With an increasing focus on how the UK is going to meet its net zero commitment by 2050, lower-carbon or emission-free alternatives to the current state of play are attracting more scrutiny.
Since transport overtook the power sector in 2016 as the leading source of UK emissions, encouraging the rapid uptake of electric vehicles (EVs) is considered by many to be a necessity.
Especially since carbon emissions from transport are showing no signs of abating. 2018 saw a 2% rise from the previous year, with the increase attributed to diesel and petrol use.
Calls to bring petrol ban forward
That’s why there are calls on the government to bring forward the proposed ban on petrol and diesel car sales to 2035 or sooner, rather than the current goal of 2040.
The government is also being asked to reconsider financial incentives to assist in the uptake of low-carbon transport. And it’s being tasked with installing more public chargers to fulfil future demand.
In a recent YouGov survey of more than 2000 Britons, 74% cited concerns about finding somewhere to charge an EV as a barrier to ownership. Some 81% also highlighted battery charge and range, and 64% the purchase price.

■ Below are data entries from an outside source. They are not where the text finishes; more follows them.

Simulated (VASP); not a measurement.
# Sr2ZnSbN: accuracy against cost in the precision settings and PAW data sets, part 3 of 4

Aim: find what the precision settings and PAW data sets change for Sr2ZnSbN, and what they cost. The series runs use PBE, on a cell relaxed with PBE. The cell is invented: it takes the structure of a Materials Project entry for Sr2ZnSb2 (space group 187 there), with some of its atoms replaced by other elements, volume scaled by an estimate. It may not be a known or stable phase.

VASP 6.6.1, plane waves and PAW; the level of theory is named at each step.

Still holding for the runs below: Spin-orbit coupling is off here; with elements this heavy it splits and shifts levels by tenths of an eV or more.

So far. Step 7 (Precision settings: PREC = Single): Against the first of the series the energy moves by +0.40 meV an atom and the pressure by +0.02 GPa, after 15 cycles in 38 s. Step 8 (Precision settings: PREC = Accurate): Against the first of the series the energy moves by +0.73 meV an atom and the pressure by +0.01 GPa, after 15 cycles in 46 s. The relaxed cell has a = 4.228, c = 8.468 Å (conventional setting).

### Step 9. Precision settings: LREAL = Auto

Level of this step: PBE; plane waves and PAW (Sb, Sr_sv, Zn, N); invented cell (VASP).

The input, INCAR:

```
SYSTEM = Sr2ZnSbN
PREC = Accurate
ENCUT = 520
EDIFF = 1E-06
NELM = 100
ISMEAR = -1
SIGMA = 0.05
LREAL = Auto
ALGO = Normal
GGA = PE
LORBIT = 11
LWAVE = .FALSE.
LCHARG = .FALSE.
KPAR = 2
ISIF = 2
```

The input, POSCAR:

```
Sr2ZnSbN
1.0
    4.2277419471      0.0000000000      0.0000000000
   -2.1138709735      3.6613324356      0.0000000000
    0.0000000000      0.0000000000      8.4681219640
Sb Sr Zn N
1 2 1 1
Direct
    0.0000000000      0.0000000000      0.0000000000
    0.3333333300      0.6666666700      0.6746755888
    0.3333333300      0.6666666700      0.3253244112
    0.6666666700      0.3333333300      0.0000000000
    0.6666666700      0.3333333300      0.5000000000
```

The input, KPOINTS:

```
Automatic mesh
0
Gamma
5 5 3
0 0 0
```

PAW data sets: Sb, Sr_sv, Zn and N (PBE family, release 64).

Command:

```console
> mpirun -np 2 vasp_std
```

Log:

Price is key for would-be EV purchasers
Yet more than half (57%) of those questioned would consider buying an EV if it was “the right price”. This increased to 73% among 18 to 24 year olds.
Certainly, since the government reduced or cut grants for plug-in hybrid EVs (PHEVs) last Autumn, sales have dropped.
In July 2019, data from the Society of Motor Manufacturers and Traders (SMMT) showed sales of PHEVs were down almost 50% compared to the previous July.
But over the same period, registrations of fully electric vehicles were up 158%, from 880 in July 2018 to 2,271 in July 2019.
This contrasts to a drop in new diesel car registrations, which were down by more than one-fifth (22.1%) year-on-year.
EV market share growing – but still low
However, in terms of market share, pure EVs still only accounted for 1% of overall car sales in the year from July 2018 to July 2019. And while this is forecast to increase to 2.2% by 2020, it’s still not going to make a dramatic dent in the carbon emissions from transport.
Concerns about the high emissions required to produce EVs also call into question their ability to significantly reduce the overall carbon-intensity of transport.
Low-emission vehicles not the answer
A recent report from a cross-party group of MPs looking at the policy landscape needed to support the UK’s net zero goal said: “The government should not aim to achieve emissions reductions simply by replacing existing vehicles with lower-emissions versions.”
We could therefore see policies that encourage greater uptake of public transport and shared car ownership, especially since the report also notes: “In the long term, widespread personal vehicle ownership… does not appear to be compatible with significant decarbonisation.”
So, as with many areas of the UK’s low-carbon transition, dramatic change is on the horizon.
If you’d like to understand how these changes will impact your business – or the positive steps you can take to reduce the carbon intensity and increase the sustainability of your operations – talk to our experts at Energy HQ. You can contact them on 0800 193 6866 or send an email to firstname.lastname@example.org.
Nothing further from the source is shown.